Bitcoin price has seen close to 45 percent correction since its all-time high achieved in early November. However, on-chain analyst and co-Founder of software firm Hypersheet Willy Woo believes that the world’s most popular cryptocurrency isn’t exhibiting a “bear market setup” despite factors suggesting it is. Woo claims that key metrics such as a strong number of long-term Bitcoin holders and growing rates of accumulation suggest that the market has not flipped the switch to bear territory yet, although the fear factor is at its peak.
Willy Woo, while speaking to Peter McCormack on the What Bitcoin Did podcast said, “Structurally on-chain, it’s not a bear market setup. Even though I would say we’re at peak fear. No doubt about it, people are really scared.”
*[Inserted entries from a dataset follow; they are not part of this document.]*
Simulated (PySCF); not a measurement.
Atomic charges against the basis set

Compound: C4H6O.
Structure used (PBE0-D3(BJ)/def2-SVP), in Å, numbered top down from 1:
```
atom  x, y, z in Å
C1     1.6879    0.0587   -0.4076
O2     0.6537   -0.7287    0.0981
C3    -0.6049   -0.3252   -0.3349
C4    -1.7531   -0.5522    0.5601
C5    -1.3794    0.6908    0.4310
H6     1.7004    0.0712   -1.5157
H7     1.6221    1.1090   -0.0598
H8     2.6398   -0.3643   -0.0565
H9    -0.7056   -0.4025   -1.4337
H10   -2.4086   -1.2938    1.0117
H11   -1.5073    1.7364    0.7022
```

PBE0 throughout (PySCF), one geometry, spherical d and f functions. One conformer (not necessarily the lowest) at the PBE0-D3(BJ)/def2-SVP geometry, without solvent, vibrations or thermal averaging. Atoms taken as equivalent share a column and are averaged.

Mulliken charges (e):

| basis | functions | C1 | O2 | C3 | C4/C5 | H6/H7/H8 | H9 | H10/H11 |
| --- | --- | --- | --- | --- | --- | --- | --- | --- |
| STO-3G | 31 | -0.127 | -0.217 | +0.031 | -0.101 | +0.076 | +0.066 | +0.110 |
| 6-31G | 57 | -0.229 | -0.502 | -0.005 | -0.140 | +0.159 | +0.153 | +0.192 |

The on-chain analyst said that the high levels of fear in the market present an opportunity as an upward retracement is likely. “It’s an opportunity to buy. You don’t often get this kind of pullback without it relief-bouncing even. You don’t sort of slide, slide, slide, and then capitulate,” said Woo.
“We’ve come down from $69,000 (roughly Rs. 51.5 lakh) to $33,000 (roughly Rs. 24.5 lakh). It would be hard-pressed to capitulate from $33,000 down to say $20,000 (roughly Rs. 15 lakh). Because that’s like retracing something like a 2018 bear market over two and a half months instead of a year.”
Woo also says that demand for Bitcoin is returning as various investors resume buying.
“Structurally, it’s [Bitcoin] very, very strong and demand started to come back. And the hodlers [long-time Bitcoin holders] that were slightly being just dispirited by the futures traders selling down have stopped selling. They’re rebounding now, and there’s accumulation coming.”
Woo suggested that the increasing influx of mainstream traders and rollout of BTC futures markets over the past few years has significantly changed the market structure of BTC in which the price directly correlates to “risk-on risk-off from macro traders looking at traditional stocks.”
“You know back in 2019 to 2020, if you looked on-chain at what the investors were doing, they were accumulating but you just couldn’t see any impact of price because the price was really dictated by traders on the futures exchanges,” he said.